Basic and Casual were new worlds and both were transitory.  PAT smacked of reality.  We started to settle in.  Tom was a great person to talk to, to use to assess ideas, to give feedback without judgment.  Well, I could tell when he did not agree with a direction I was going, but he didn’t use the word “wrong.”  He made it safe to think and to talk.

After PAT, it was on to the Defense Language Institute English Language Center technical school.  I think we moved to another set of barracks, but they were in the same Block I configuration as those we had in PAT.  Tom and I roomed together again.  Good.

With a set schedule for classes that wasn’t very robust (something like 8 am to 5 pm, Monday through Friday) we started to live lives that must have been what it would have been like in a college dorm.  A few of the married guys in our class decided to move their families to San Antonio and were allowed to live off base with them.  Tom and his wife chose not to do that.  I think it was because she had started a career and this eight week school in San Antonio would be short and disruptive.  I got lucky again:  Tom stayed in the barracks as my roomie.

Tech school was fun and easy for us.  It was also our last bulwark before facing the inevitable PCS (Permanent Change of Station) to the unknown, though a little less-feared Viet Nam.  In a way, the long pipeline served to acclimate us a bit to a tour of duty in a war zone.  However, we also got smarter.  We learned where we would work and live (Saigon and hotels).  We learned we’d have short work shifts (8-1 or 1-6, I think).

We had drawn together the scuttlebutt as to why we were stuck in Casual for so long.  It wasn’t Air Force mismanagement and it wasn’t entirely because of the US withdrawal of forces we had come to know as Vietnamization.  A lot of it was because so many of our predecessor teachers in Viet Nam liked the duty there so much that they were extending their assignments, obviating us showing up as their replacements.  Hey, it couldn’t be all that bad if guys just like us were choosing to stay longer!  Well, we used that as a tool anyway with ourselves, each other and our families.

In late March 1970, we got our orders and found out we’d be departing CONUS (Continental United States) on the same date.  On or about April 29 those of us in our class were to show up at San Francisco International Airport to catch planes for Tan Son Nhut Air Base, Saigon, in the Republic of South Viet Nam.  In mid-April Tom and I parted at Lackland, he to return to Michigan and I to Washington to scrounge whatever we could out of the ten days we had available to us before “shipping out.”

It went fast for me.  It must have gone even faster for Tom, his wife and their families.  How do you spread and share your time appropriately among so many entities?  None would feel they got enough.  Each was correct.

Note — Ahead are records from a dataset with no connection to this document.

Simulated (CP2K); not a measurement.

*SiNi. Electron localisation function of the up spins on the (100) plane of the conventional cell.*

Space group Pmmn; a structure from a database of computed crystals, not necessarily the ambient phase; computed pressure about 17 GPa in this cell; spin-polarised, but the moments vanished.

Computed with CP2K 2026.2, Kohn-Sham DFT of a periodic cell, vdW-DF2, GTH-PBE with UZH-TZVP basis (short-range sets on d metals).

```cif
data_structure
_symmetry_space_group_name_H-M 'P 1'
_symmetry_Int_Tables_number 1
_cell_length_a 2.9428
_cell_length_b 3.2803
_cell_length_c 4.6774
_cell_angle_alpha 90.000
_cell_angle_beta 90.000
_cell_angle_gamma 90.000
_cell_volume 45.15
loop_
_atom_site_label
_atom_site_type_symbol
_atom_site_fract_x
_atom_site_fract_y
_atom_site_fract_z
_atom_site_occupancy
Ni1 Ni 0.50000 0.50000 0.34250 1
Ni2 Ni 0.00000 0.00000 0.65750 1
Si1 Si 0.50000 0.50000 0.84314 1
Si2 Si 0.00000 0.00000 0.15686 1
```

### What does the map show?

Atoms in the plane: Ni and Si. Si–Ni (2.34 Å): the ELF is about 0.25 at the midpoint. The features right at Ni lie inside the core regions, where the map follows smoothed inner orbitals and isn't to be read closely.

After going hither, thither and yon, Tom, I and the others rendezvoused at SFO.  I can’t recall if we flew out of SFO or were bused to Travis AFB for departure.  Regardless of the departure point, we got on a chartered Pan American 707 jet.  That plane was packed!  Even so, it was Tom and I together again!  We teamed up with Fred too.  Fred was at the window, Tom on the aisle and I in the middle seat, all on the port side of the plane.  We sat like that enroute to a fueling stop at Elmendorf AFB in Anchorage and another fueling stop at, I think, Yakota AB, Japan or Kadena AB, Okinawa.

On to the RSV.  We must have talked en route, but I don’t recall a single word or idea until we crossed the South Viet Nam coastline.  At that point Fred announced, “Look, I can see the war!” or words to that effect when he spied the craters from bomb or cannon fire in the defoliated red clay of the coastal region.  In-bound to the war zone.  We were gonna be soldiers.  Hang on to yer ass!

After arrival, processing and all the stuff the US Air Force and Army needed to have us do, we were in-country.  Wherever Tom went I tagged along, or we were shuffled forward together.  Actually, I think we both just followed our herd of fellow Palace Dog English teachers.  After being issued our Load Bearing Equipment (LBE) and tropical weight clothes, we were bused to the hotel complex in Cho Lon, the Chinese district of Saigon where we’d be housed.  Our group was split up with some being sent to the White Hotel and the rest of us to the St. George.  Tom and I stayed paired up.  We were placed temporarily in some room on the third floor, I think, but we got put in Room 618 right away.   We stayed assigned to that three person room for the rest of our one year tours.

Tom got the bed by the window, I was close to the door and the third was by the bathroom.  Each had its own advantages and disadvantages.  I think we were both happy with our locations.  I don’t recall much about what we did or said after those first couple of days until it was time for Christmas.  We must have said a lot, though, because a lot happened.

Then, it was Christmas time.  I think Ralph joined us as our roommate just before or after that holiday.  Tom and I both got boxes of goodies from home for Christmas.  We each savored opening those boxes.  We shared all the food we kept pulling out of those containers.  My favorite was the pudding in individual cups with pull open tabs.  I don’t know why because pudding wasn’t necessarily a big thing for me as a kid.  It was great right there right then though.  My container was full of food.  Tom’s had all that, too, but I think he also had a little artificial, fully decorated Christmas tree in there.  Maybe not, but somehow we ended up with one of those in our room and I don’t think it was from Spokane.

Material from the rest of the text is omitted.